Ryan Frost, author and University of Richmond alumnus, debuted his most recent play, “September 12th,” on Sept. 10 and 11 at the Virginia Repertory Theatre. The script was based on Frost's experience of 9/11 as a freshman at Richmond.

The entire performance takes place in a dorm room the evening of Sept. 11. The piece follows five Richmond freshmen as they react to the events. The script was originally written as a film screenplay, and Frost’s goal is to film “September 12th" next summer.

Katie Sands, a performer in the reading and Westhampton College '15, said she had a rewarding experience participating in the scripted reading. Sands said Frost was able to incorporate the serious moments into the script without it being too serious. “He is still keeping the light heartedness of the play,” Sands said, “and he does a good job capturing the perspective of college students.”

Anna Porter, WC '15, attended the performance, and said she enjoyed the scripted reading. “I think there’s something to be said for a performance that can be both funny and sentimental,” Porter said. “I think it struck a good balance.”

Porter said the performance showed a realistic college response, as the students were trying to have fun and ignore the events of 9/11, but at the same time, also trying to deal with something that was very emotionally difficult to handle.

All main characters in the script were college students who have no direct relationship to anyone who died in 9/11.

Professor Monika Siebert led the talkback after Wednesday evening’s performance. Siebert, Frost and two of the Richmond actors also participated in the talkback and answered questions from the audience.

Siebert said she started teaching a class at Richmond about 9/11 literature in 2011 for the 10-year anniversary of 9/11. Her class, Literature After 9/11, looks at how this event has been represented and commemorated in American and world literature.

Frost said he included a professor in the talkback because he never considered what it was like to be a professor during 9/11. Siebert was in her second year teaching at Syracuse University when the 9/11 attacks occurred. Siebert said that as a naturalized American, these attacks had given her the opportunity to think about her allegiance to this country. “Growing up in Poland, the United States had an iconic importance and presence,” Siebert said.

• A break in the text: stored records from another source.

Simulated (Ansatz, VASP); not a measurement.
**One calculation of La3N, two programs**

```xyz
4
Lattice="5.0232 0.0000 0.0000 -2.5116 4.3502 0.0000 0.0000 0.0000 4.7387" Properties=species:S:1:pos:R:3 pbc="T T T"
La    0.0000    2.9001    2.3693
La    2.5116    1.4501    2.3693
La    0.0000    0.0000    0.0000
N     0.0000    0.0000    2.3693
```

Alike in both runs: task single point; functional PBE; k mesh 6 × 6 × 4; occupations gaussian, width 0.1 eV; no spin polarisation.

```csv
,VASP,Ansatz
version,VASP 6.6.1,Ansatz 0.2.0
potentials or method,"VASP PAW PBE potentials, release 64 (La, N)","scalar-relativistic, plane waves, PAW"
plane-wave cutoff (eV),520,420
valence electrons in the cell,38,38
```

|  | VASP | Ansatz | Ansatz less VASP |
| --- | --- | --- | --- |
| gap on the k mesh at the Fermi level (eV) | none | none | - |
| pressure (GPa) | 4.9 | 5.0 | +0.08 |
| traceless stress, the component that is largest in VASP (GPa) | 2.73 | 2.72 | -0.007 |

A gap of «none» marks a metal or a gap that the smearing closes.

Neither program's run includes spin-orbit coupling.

Frost said he thought this story was important because in five years from now, every college freshman will have been born after 9/11. “People will always remember that day from New York and Washington, and remember the heroes and people who lost their lives," Frost said, "but I don’t think that national consciousness, what it was like for everyone that day, will hold up historically."

Siebert said 9/11 was an important topic to study because we still live with the consequences of it. “We have American troops positioned around the globe fighting the war on terror and the geopolitical situation the attacks came out of has only intensified, by no means is this a concluded historical event,” Siebert said.

“It is going to be the defining historic event of your generation,” Siebert said. "It shaped your world in certain ways.”